Originally posted May 20, 2017.
“Be kind, for everyone you meet is fighting a hard battle.” — Thought to be originated by Ian Maclean
Finding talent is difficult, regardless of whether you’re the president of the United States trying to fill a cabinet post or an employer trying to place an $8/hr. rank-and-file employee.
The problem with people is that they often have messy lives and have challenges that can affect their work.
Employers are often more likely to come from a different socio-economic background than many of their rank and file employees. Engineers, doctors, lawyers, and professionals are often coming from a different background than many laborer positions making $10 or less an hour.
Consider that at the writing of this article, the unemployment rate is 4.7% in the United States.
Economists often say “full employment” is considered to be at about 4%. In other words, most people who want to work are able to have work. (They may not make as much as they want or they may not have as many hours as they want, but that’s another story.)
In other words, about 4% of the workforce or those wanting to be in the workforce may not be ready for employment.
There can be several reasons for this.
Consider the following:
–15.1 million, or about 7% of adults 18 and older had Alcohol Use Disorder, according to the National Institute on Alcohol and Abuse and Alcoholism.
-About 31% of children live with single parents. Being a single parent makes it much harder to be a part of the workforce.
-About 6 million Americans have felony convictions. This can be especially tough considering some companies have rules that they don’t hire felons.
-About 20.5 million Americans 12 and older have a substance use disorder.

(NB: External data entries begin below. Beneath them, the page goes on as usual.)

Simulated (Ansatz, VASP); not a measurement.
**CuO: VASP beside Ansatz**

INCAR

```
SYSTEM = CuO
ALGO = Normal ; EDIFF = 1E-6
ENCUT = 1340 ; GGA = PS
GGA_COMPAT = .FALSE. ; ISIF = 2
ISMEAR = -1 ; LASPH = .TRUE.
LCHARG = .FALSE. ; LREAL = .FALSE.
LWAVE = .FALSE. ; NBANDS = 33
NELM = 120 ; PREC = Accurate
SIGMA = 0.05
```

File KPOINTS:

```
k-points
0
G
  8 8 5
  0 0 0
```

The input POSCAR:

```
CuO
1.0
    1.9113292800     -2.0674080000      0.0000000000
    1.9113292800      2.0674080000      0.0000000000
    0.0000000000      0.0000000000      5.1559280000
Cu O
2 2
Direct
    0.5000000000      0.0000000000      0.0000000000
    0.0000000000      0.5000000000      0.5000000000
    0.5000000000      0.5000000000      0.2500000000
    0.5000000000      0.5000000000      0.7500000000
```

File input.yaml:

The list of hardships and addictions can go on.
Many Americans are struggling. In many cases, they’re struggling for causes that they brought on themselves. Chances are if you work in a company that has at least a handful of people, at least one is going to have some struggles.
And these issues affect the workforce.
Being aware of this won’t solve the problems they’re dealing with, but it can hopefully make us all think twice before making a snap judgement.